Polymer-clay, polymer-cement and polymer-nanotubes nanocomposites: The role of the interface
 
Henri Van Damme
Ecole Supérieure de Physique et Chimie Industrielles de Paris (ESPCI)
Physico-Chimie des Polymères et des Milieux dispersés
10 rue Vauquelin, 75231 Paris cedex 05, France
henri.vandamme@espci.fr
 
主持人:白树林 教授
 
时  间: 9月26日(周二) 下午15:30 -17:00
 
地  点: 北京大学法学院一层5122-1房间
 
This presentation is a comparative discussion of several parameters which have to be taken into account in the design and the synthesis of nanocomposites with enhanced mechanical properties. The first parameter – or parameters family – gathers the intrinsic mechanical properties of the filler nanoparticles. The second family of parameters is the quality of the filler-matrix interface, “good quality” being associated, in thermodynamic terms, with low interface energy and good wetting conditions. In more chemical terms, it means strong polymer-filler bonds and a high surface density of bonds. In order to discuss the relative importance of these parameters, several systems, taken from the literature and from our own work, will be compared. This will include: (i) amorphous (epoxy, PMMA) and semi-crystalline (Nylon) polymers, (ii) clay, cement or carbon nano-particles and (iii) covalent or van der Waals polymer-filler bonds. The result will be discussed in terms of molecular mobility and glass transition temperature gradient at the interface.
 
Biography:                                                         
 
Henri Van Damme has been professor at ESPCI (Ecole Supérieure de Physique et Chimie Industrielles) in Paris since 1999. He is primarily interested in the chemomechanics of cement-based and clay-based materials and in their interactions with polymers.

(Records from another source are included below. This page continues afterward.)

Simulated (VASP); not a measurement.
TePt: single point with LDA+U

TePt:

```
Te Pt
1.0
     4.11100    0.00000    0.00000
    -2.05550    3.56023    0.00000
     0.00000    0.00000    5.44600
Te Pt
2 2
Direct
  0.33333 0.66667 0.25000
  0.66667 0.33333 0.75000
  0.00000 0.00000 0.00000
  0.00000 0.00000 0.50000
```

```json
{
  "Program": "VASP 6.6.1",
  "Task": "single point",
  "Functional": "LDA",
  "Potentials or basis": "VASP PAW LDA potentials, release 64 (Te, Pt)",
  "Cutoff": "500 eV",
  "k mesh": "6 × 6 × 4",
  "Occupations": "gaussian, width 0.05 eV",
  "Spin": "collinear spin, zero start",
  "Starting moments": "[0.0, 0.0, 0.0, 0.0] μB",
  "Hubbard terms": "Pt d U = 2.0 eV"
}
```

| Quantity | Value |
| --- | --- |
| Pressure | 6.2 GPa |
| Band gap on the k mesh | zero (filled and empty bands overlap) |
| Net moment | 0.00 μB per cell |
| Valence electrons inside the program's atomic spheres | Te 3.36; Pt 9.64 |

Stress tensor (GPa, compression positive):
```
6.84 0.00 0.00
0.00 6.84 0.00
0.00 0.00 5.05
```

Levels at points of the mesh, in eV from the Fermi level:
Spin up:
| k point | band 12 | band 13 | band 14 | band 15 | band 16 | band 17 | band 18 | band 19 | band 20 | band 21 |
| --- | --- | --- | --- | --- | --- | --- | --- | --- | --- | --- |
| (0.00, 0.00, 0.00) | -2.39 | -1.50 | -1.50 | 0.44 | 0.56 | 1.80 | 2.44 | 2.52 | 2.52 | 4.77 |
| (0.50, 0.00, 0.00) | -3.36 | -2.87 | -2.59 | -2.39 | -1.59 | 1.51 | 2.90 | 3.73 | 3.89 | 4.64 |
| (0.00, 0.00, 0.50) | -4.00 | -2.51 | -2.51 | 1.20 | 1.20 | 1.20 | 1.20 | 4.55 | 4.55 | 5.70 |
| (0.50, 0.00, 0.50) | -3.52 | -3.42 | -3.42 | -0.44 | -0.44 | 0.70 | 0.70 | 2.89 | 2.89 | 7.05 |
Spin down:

Van Damme received his graduate degree in bio- and chemical engineering in 1969 and his PhD degree in materials science in 1973, both from the University of Louvain, Belgium. His thesis work was on diffusion in glasses and in adsorbed fluids. He then moved to the CNRS in Orléans, France, where, after a two-year post-doctoral position researching on adsorption of dye molecules and metal clusters, he was appointed to a research scientist position. From 1976 through 1985, including a sabbatical year at the University of Wisconsin, Milwaukee, Van Damme worked on heterogeneous photocatalysis and on the photochemical conversion of solar energy in colloidal systems. From 1985 through 1999, he was director of the CNRS Research Center on Divided Matter and his interest shifted to porous and dispersed materials, complex fluids, and the physics of fractals, with a growing interest in cement-based materials. In 1999 he joined the ESPCI in Paris to head the Structural and Macromolecular Physical Chemistry laboratory from 1999 to 2005, where he started working on polymer-based hybrids and nanocomposites.
Henri Van Damme has been president of the Condensed Matter Physics division of the National Committee for Scientific Research from 1995 to 2000. He is Scientific Counselor at the Atomic Energy Commissariat (CEA), at the French Petroleum Institute (IFP) and at the Scientific and Technical Center for Building (CSTB). He is the author of approximately 150 papers and book chapters.